This was surprising because the people who examined the various recommendations were all volunteers and from experience no Guyanese ever refused to work for the recognition of others. Of course, if one stayed on a commission for too long one could either become too old or could simply die.

We know that the awards began in 1970 when Guyana became a Republic. I know that the members changed after 1992 when the new administration came into office. I also know that the people who served on that commission would have aged by almost 15 years today.

But four years ago they would have been very active. I want to suspect that the awards were put on hold in the wake of the 2002 Camp Street jailbreak and further suspended during the harsh year, 2003, when gunmen ruled the roost.

This country has one thing going for it. Whenever something is ignored, if even for a brief while, it often disappears. When television came to this country in 1982, people realized that they could see movies from within the confines of their homes. Someone might have said that he would skip the cinema for a week and return the following week.

History has shown us that the cinema industry has all but died simply because people opted to resort to television.

The national awards almost went the same way. There is now one fear. Will they be cheapened since people went without them for so long?

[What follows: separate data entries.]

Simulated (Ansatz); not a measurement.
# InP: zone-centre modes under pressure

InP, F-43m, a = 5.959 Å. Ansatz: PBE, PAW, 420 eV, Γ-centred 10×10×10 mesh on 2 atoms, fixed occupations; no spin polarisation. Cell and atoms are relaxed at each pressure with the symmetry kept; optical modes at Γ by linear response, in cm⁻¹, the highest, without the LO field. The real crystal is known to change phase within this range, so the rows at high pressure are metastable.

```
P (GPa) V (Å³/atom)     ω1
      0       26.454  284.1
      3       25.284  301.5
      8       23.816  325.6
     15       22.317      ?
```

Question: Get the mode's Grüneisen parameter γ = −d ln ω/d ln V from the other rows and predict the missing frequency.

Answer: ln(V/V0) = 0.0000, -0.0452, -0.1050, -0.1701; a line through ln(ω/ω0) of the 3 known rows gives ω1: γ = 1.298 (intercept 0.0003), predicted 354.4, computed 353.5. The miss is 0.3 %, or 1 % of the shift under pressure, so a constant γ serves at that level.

The list this year, once the nominations come in, should be impressive. There was the construction of the National Stadium at Providence that allowed this country to host aspects of Cricket World Cup 2007 and position ourselves to host the Champions Trophy in three years' time.

While the Indians could get honorary awards, the Guyanese who ensured that the pitch and outfield reached the standards they did should be recognized. I know that there are those who would say that a foreign company supervised the work but this was simply because of the demands of the International Cricket Council.

I am hard pressed to find anything really spectacular that anyone did over the past four years except if I look in the construction industry. These past few months we saw numerous hotels going up and in so doing, paved the way for Guyana to host conferences and conventions.

It is difficult to imagine that we could not host a simple Lions Convention once more than 200 people were coming. That number would be child's play to accommodate in just about any other country, but not Guyana . So it is likely that the nation may wish to honour those who constructed the hotels in the same way the nation recognized those who, through their initiative, introduced television to Guyana .

In the field of sports we do not have too much to shout about except the fact that we have Nicolette Fernandes who has broken into the world rankings in the field of squash, and those boxers who won world titles.

We have some people who are continuing to help those afflicted by HIV and AIDS. These are the people who set up non-governmental organisations, some of which set the stage for the others that emerged.

Some teachers, working with great odds, produced students that could hold their own in any part of the world. But then again, it has not been a culture to recognize the efforts of those teachers.

However, we have been quick to recognize politicians for whatever reason. Politicians are people who, for the greater part, spout rhetoric. Rarely do they do something spectacular unless they operate on the international stage.

I would expect the list to be relatively small if the awards are to be of any significance. We could trivialize the awards by handing them out to just about any Tom, Dick and Harry, but awards are not to be trivialized.

Over the past three or four years, too, there were some enterprising Guyanese who brought the music industry to Guyana . In the past, musicians had to travel to either Barbados or Jamaica . They could use the facilities at the radio station to record their voice then send it to be mixed with the music.

Today people invested, and there are at least two big recording studios that actually attract people from those countries to which we had to send our music at great cost. It might be well to recognize them.

I am looking forward to the announcements in May. I do not expect to be surprised especially since many people who were capable of doing great things for this country, opted to leave for greener pastures.

Yet, I am happy that the institution of national awards is returning. A nation needs to have something to say think you to those who remain to help and this poor country should be no exception.